The day’s events capped a stunning fall from grace in recent weeks for the 30-year-old, who amassed a fortune valued over $20 billion as he rode a cryptocurrency boom to build FTX into one of the world’s largest exchanges before it abruptly collapsed this year.

Bankman-Fried has previously apologized to customers and acknowledged oversight failings at FTX, but said he does not personally think he has any criminal liability.

Earlier on Tuesday, U.S. Attorney Damian Williams in New York said Bankman-Fried made illegal campaign contributions to Democrats and Republicans with “stolen customer money,” saying it was part of one of the “biggest financial frauds in American history.”

“While this is our first public announcement, it will not be our last,” he said, adding Bankman-Fried “made tens of millions of dollars in campaign contributions.”

Bankman-Fried faces a maximum sentence of 115 years in prison if convicted on all eight counts, prosecutors said, though any sentence would depend on a range of factors.

Williams declined to say whether prosecutors would bring charges against other FTX executives and whether any FTX insiders were cooperating with the investigation.

In his first in-person public appearance since the cryptocurrency exchange’s collapse, Bankman-Fried appeared in court on Tuesday in the Bahamas, where FTX is based and where he was arrested at his gated community in the capital, Nassau.

He appeared relaxed when he arrived at the heavily guarded Bahamas court and told the court he could fight extradition to the United States.

Bahamian prosecutors had asked that Bankman-Fried be denied bail if he fights extradition.

“Mr. Bankman-Fried is reviewing the charges with his legal team and considering all of his legal options,” his lawyer, Mark S. Cohen, said in an earlier statement.

FTX’s current CEO, John Ray, told congressional lawmakers on Tuesday that FTX lost $8 billion of client money, saying the company showed “absolute concentration of control in the hands of a small group of grossly inexperienced, nonsophisticated individuals.”

In the indictment unsealed on Tuesday morning, U.S. prosecutors said Bankman-Fried had engaged in a scheme to defraud FTX’s customers by misappropriating their deposits to pay for expenses and debts and to make investments on behalf of his crypto hedge fund, Alameda Research LLC.

He also defrauded lenders to Alameda by providing false and misleading information about the hedge fund’s condition, and sought to disguise the money he had earned from committing wire fraud, prosecutors said.

Both the U.S. Securities and Exchange Commission (SEC) and the Commodity Futures Trading Commission (CFTC) alleged Bankman-Fried committed fraud in lawsuits filed on Tuesday.

The CFTC sued Bankman-Fried, Alameda and FTX on Tuesday, alleging fraud involving digital commodity assets.

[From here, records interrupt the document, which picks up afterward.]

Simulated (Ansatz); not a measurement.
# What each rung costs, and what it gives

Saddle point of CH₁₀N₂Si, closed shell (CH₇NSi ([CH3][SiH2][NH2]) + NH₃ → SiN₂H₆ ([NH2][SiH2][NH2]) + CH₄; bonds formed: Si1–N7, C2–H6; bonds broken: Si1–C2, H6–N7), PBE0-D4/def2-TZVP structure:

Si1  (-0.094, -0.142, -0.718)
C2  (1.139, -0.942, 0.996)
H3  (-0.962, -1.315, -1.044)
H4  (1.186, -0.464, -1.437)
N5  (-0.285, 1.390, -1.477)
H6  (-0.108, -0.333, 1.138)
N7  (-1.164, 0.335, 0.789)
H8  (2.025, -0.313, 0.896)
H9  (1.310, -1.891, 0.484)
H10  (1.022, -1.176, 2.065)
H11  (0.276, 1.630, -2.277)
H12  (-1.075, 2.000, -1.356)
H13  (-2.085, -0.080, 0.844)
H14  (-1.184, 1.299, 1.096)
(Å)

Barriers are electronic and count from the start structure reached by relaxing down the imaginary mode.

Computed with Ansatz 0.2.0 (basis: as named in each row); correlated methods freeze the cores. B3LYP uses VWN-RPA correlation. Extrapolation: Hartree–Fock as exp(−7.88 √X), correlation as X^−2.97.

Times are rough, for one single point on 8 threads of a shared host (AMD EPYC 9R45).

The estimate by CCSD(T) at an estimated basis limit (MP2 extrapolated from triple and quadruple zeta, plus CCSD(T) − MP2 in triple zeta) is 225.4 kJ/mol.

Since at least May 2019, FTX raised more than $1.8 billion from equity investors in a years-long “brazen, multi-year scheme” in which Bankman-Fried concealed FTX was diverting customer funds to Alameda Research, the SEC alleged.

Bankman-Fried, who founded FTX in 2019, was an unconventional figure who sported wild hair, t-shirts and shorts on panel appearances with statesmen like former U.S. President Bill Clinton. He became one of the largest Democratic donors, contributing $5.2 million to President Joe Biden’s 2020 campaign. Forbes pegged his net worth a year ago at $26.5 billion.

FTX filed for bankruptcy on Nov. 11, leaving an estimated 1 million customers and other investors facing losses in the billions of dollars. The collapse reverberated across the crypto world and sent bitcoin and other digital assets plummeting.

The collapse was one of a series of bankruptcies in the crypto industry this year as digital asset markets tumbled from 2021 peaks. A crypto exchange is a platform on which investors can trade digital tokens such as bitcoin.

As legal challenges mount, the U.S. Congress is also looking at crafting legislation to rein in a loosely-regulated industry.

FTX has shared findings with the SEC and U.S. prosecutors, and is investigating whether Bankman-Fried’s parents were involved in the operation.

The attorney general’s office of the Bahamas said it expected Bankman-Fried to be extradited to the United States.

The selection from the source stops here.